3. Coating Preparation and Application
The coating for lost foam castings must provide a strong refractory barrier, good permeability for foam degradation products, and adequate strength to withstand sand pressure. I formulated a coating using the composition listed in Table 3.
| Material | Function | Quantity (kg) |
|---|---|---|
| Phenolic resin | Organic binder | 20 |
| Zircon flour | Refractory aggregate | 200 |
| Silica flour | Refractory filler | 50 |
| Polyvinyl acetate (PVA) glue | Inorganic binder | 8 |
| Carboxymethyl cellulose (CMC) | Composite binder | 15 |
| Lithium bentonite | Suspension agent | 5 |
| Sodium carbonate | Defoamer | 5 |
| Water | Vehicle | To reach target viscosity |
To prepare the coating, I first made a bentonite slurry by mixing lithium bentonite with warm water at a 1:10 ratio and stirring at high speed for 30–40 minutes. CMC was soaked in water to form a gel. These were combined with the other dry ingredients and water in a mixer, stirred for 2 hours, then transferred to the coating tank.

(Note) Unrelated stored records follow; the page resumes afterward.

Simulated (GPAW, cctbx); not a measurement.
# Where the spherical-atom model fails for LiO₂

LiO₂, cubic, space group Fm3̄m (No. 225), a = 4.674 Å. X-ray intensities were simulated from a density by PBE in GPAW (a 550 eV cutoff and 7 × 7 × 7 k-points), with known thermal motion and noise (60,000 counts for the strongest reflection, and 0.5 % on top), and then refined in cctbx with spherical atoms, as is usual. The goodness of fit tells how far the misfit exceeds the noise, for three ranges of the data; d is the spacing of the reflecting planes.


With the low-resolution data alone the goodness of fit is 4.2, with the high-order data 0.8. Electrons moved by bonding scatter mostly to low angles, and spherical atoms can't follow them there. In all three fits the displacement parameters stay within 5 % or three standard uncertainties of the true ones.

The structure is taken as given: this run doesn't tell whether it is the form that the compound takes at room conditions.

The entire pattern assembly (including gating and risers) was coated as a single unit to maintain integrity. Three coats were applied with intermediate drying. The first coat was 1 mm thick, dried at 45–50°C for 12 hours. The second coat was also 1 mm, dried for another 12 hours. The third coat, applied only on the gating system, joints, and hot spots, was 1–1.2 mm thick, followed by 12 hours of drying. After drying, the pattern was inspected for any white spots (uncoated areas) and repaired if necessary.
4. Molding and Sand Packing
For lost foam castings, the sand flask must provide adequate negative pressure and allow efficient gas evacuation. I used a steel flask measuring 1500 mm × 1500 mm × 2300 mm with vacuum extraction from the bottom and one side. Two 70 mm diameter vacuum pipes ensured sufficient flow rate to exceed the gas generation rate from foam pyrolysis.
The sand consumption parameters were: bottom sand bed 200 mm, minimum side clearance 150 mm, top sand cover 400 mm. The sand was silica sand (ceramic bead type, see Table 4) with a compaction angle of 40°. Vibration was applied in three dimensions with five vibration stations (positions marked in the original design) for 2 minutes each at an acceleration of 10 m/s² and frequency 30 Hz. A 40 mm thick magnesia‑carbon brick was placed at the base of the sprue to prevent erosion of the coating by prolonged metal flow.
| Parameter | Value |
|---|---|
| Flask size (mm) | 1500 L × 1500 W × 2300 H |
| Vacuum system | Bottom + side, dual 70 mm pipes |
| Sand type | Ceramic bead (spherical sand) |
| Bottom sand (mm) | 200 |
| Side clearance (mm) | ≥150 |
| Top sand cover (mm) | 400 |
| Vibration acceleration (m/s²) | 10 |
| Vibration frequency (Hz) | 30 |
| Number of vibration cycles | 5 (each 2 min, in 5 positions) |
| Compaction angle | 40° |
| Brick at sprue base | 40 mm thick MgO‑C brick |
5. Melting and Pouring
I used a 3‑ton medium‑frequency induction furnace with a silica dry‑rammed lining. The charge consisted of heavy scrap steel (thickness >6 mm) with carbon content ≤0.35% in the raw material, aiming for ≤0.30% carbon in the melt to avoid excessive gas and inclusions. The target composition is shown in Table 5.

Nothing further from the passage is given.